Zebra/book/src/dev/rfcs/0000-template.md

5.6 KiB

Summary

One paragraph explanation of the feature.

Motivation

Why are we doing this? What use cases does it support? What is the expected outcome?

Definitions

Lay out explicit definitions of any terms that are newly introduced or which cause confusion during the RFC design process.

Guide-level explanation

Explain the proposal as if it was already included in the project and you were teaching it to another Zebra programmer. That generally means:

  • Introducing new named concepts.
  • Explaining the feature largely in terms of examples.
  • Explaining how Zebra programmers should think about the feature, and how it should impact the way they use Zebra. It should explain the impact as concretely as possible.
  • If applicable, provide sample error messages, deprecation warnings, migration guidance, or test strategies.
  • If applicable, describe the differences between teaching this to existing Zebra programmers and new Zebra programmers.

For implementation-oriented RFCs (e.g. for Zebra internals), this section should focus on how Zebra contributors should think about the change, and give examples of its concrete impact. For policy RFCs, this section should provide an example-driven introduction to the policy, and explain its impact in concrete terms.

Reference-level explanation

This is the technical portion of the RFC. Explain the design in sufficient detail that:

  • Its interaction with other features is clear.
  • It is reasonably clear how the feature would be implemented, tested, monitored, and maintained.
  • Corner cases are dissected by example.

The section should return to the examples given in the previous section, and explain more fully how the detailed proposal makes those examples work.

Module Structure

Describe the crate and modules that will implement the feature.

Test Plan

Explain how the feature will be tested, including:

  • tests for consensus-critical functionality
  • existing test vectors, if available
  • Zcash blockchain block test vectors (specify the network upgrade, feature, or block height and network)

The tests should cover:

  • positive cases: make sure the feature accepts valid inputs
  • negative cases: make sure the feature rejects invalid inputs
  • edge cases: make sure that boundary conditions are correctly handled

Drawbacks

Why should we not do this?

Rationale and alternatives

  • What makes this design a good design?
  • Is this design a good basis for later designs or implementations?
  • What other designs have been considered and what is the rationale for not choosing them?
  • What is the impact of not doing this?

Prior art

Discuss prior art, both the good and the bad, in relation to this proposal. A few examples of what this can include are:

  • For community proposals: Is this done by some other community and what were their experiences with it?
  • For other teams: What lessons can we learn from what other communities have done here?
  • Papers: Are there any published papers or great posts that discuss this? If you have some relevant papers to refer to, this can serve as a more detailed theoretical background.
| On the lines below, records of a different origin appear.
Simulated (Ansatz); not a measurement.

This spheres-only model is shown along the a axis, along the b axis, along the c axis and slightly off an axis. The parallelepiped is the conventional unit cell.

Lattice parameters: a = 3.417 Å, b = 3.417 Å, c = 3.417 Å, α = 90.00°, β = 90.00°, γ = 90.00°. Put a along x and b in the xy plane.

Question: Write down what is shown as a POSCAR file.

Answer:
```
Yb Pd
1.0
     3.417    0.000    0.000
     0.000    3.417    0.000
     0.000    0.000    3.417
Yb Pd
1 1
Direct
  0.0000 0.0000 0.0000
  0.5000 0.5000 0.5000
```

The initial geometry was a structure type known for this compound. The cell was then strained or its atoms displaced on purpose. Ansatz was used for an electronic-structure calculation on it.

This section is intended to encourage you as an author to think about the lessons from other projects, to provide readers of your RFC with a fuller picture. If there is no prior art, that is fine - your ideas are interesting to us whether they are brand new or if they are an adaptation from other projects.

Note that while precedent set by other projects is some motivation, it does not on its own motivate an RFC. Please also take into consideration that Zebra sometimes intentionally diverges from common Zcash features and designs.

Unresolved questions

  • What parts of the design do you expect to resolve through the RFC process before this gets merged?
  • What parts of the design do you expect to resolve through the implementation of this feature before stabilization?
  • What related issues do you consider out of scope for this RFC that could be addressed in the future independently of the solution that comes out of this RFC?

Future possibilities

Think about what the natural extension and evolution of your proposal would be and how it would affect Zebra and Zcash as a whole. Try to use this section as a tool to more fully consider all possible interactions with the project and cryptocurrency ecosystem in your proposal. Also consider how the this all fits into the roadmap for the project and of the relevant sub-team.

This is also a good place to "dump ideas", if they are out of scope for the RFC you are writing but otherwise related.

If you have tried and cannot think of any future possibilities, you may simply state that you cannot think of anything.

Note that having something written down in the future-possibilities section is not a reason to accept the current or a future RFC; such notes should be in the section on motivation or rationale in this or subsequent RFCs. The section merely provides additional information.